Cooking with friends is more enjoyable

Published 11:59 pm Friday, March 20, 2009

My husband gave me my favorite Alabama chef’s new cookbook for Christmas—Frank Stitt’s Botegga Favorita (A Southern Chef’s Love Affair with Italian Food). I love his first cookbook Frank Stitt’s Southern Table and my friend Alice and I have been cooking from it separately for the last few years. Recently my husband thought Alice and I should restart our old habit of cooking together. I’ve told you that we spent several years cooking through my favorite French chef’s book Roger Verge’s Entertaining in the French Style. Maybe since we both like Stitt, we could do menus from his new cookbook. I gave her a call. She went and bought the book and we planned the following menu.

The men do the drinks and since this meal was at our house, my husband chose the drink—from Stitt’s cookbook, of course. An apertivo is appropriate for our Southern chef’s Italian meal. The Italian café would find patrons drinking a glass of bubbly prosecco, a Campari-soda, a dry vermouth, or a Bellini —- with some olives, almonds, or salty chips—salty nibbles that are a perfect match for apertivi.

Stitt likes the limoncello but my husband thought that too summery and chose the classic Negroni. In the 1920s Gasparé Campari invented a cocktail of sweet vermouth, soda, and Campari—his own trademarked alcoholic blend of 60-plus bitter herbs and aromatics. It was so popular with the American patrons that it became known as an Americano. Legend has it that an Italian count named Camillo Negroni asked a Florentine bartender to substitute a splash of gin for the soda.

Negroni

1 ounce Campari

1 ounce gin

1 ounce sweet vermouth

Twist of orange peel

Fill an old-fashioned glass with ice. Add all ingredients except the orange peel. Stir. Garnish with the orange twist. Cin Cin!—Cheers!

We chose as a primo piatto the Parmesan Soufflé that is a popular dish that we have enjoyed at Botegga in Birmingham.

Parmesan Soufflé

For the Soufflés:

8 large eggs

3 cups heavy cream

½ teaspoon roasted garlic puree

Pinch of freshly grated nutmeg

¾ cup freshly grated Parmigiano-Reggiano

½ teaspoon kosher salt, or to taste

¼ teaspoon white pepper, or to taste

Dash of Tabasco or pinch of cayenne

½ recipe White Butter Sauce (given below)

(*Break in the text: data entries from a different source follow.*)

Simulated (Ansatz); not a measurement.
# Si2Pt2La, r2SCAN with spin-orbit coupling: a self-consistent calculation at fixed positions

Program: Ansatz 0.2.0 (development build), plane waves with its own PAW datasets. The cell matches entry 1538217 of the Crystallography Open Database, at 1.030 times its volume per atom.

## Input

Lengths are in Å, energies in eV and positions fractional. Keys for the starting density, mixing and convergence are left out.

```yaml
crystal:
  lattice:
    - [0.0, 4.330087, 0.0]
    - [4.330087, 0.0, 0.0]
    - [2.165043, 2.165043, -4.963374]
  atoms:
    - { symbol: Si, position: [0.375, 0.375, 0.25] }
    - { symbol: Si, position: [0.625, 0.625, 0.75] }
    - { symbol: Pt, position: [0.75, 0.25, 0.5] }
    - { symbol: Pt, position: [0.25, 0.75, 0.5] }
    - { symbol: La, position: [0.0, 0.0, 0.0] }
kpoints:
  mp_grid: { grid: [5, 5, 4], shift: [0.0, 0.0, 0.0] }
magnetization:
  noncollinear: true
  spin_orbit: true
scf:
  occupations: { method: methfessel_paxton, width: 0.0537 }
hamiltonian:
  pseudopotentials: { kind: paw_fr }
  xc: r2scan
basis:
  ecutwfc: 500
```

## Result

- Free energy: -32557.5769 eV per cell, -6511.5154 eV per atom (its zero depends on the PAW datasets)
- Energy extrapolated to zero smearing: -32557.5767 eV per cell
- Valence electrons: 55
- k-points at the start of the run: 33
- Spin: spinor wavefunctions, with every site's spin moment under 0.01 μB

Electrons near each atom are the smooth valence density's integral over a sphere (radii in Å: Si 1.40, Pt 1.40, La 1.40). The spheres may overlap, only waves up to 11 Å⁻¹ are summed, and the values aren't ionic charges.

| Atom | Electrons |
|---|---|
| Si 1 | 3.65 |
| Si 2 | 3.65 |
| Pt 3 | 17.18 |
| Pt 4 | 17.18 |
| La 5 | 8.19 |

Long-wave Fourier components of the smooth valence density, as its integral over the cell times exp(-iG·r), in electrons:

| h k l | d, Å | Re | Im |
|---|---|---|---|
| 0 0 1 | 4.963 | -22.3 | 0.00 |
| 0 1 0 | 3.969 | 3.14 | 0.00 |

1 tablespoon unsalted butter

2 cups quartered or thickly sliced cremini, oyster, or button mushrooms (I just used button mushrooms since the others are hard to find)

1 shallot, minced

2 thyme sprigs, leaves only (if you haven’t already, go buy some thyme plants at a nursery and put them in pots near your kitchen door.)

Kosher salt and freshly ground black pepper to taste

4 very thin slices prosciutto di Parma, cut into ¼-inch julienne (thin strips)

Preheat the oven to 300 degrees. Butter six 6-ounce ramekins (or cups) and place them in a large shallow baking dish or pan.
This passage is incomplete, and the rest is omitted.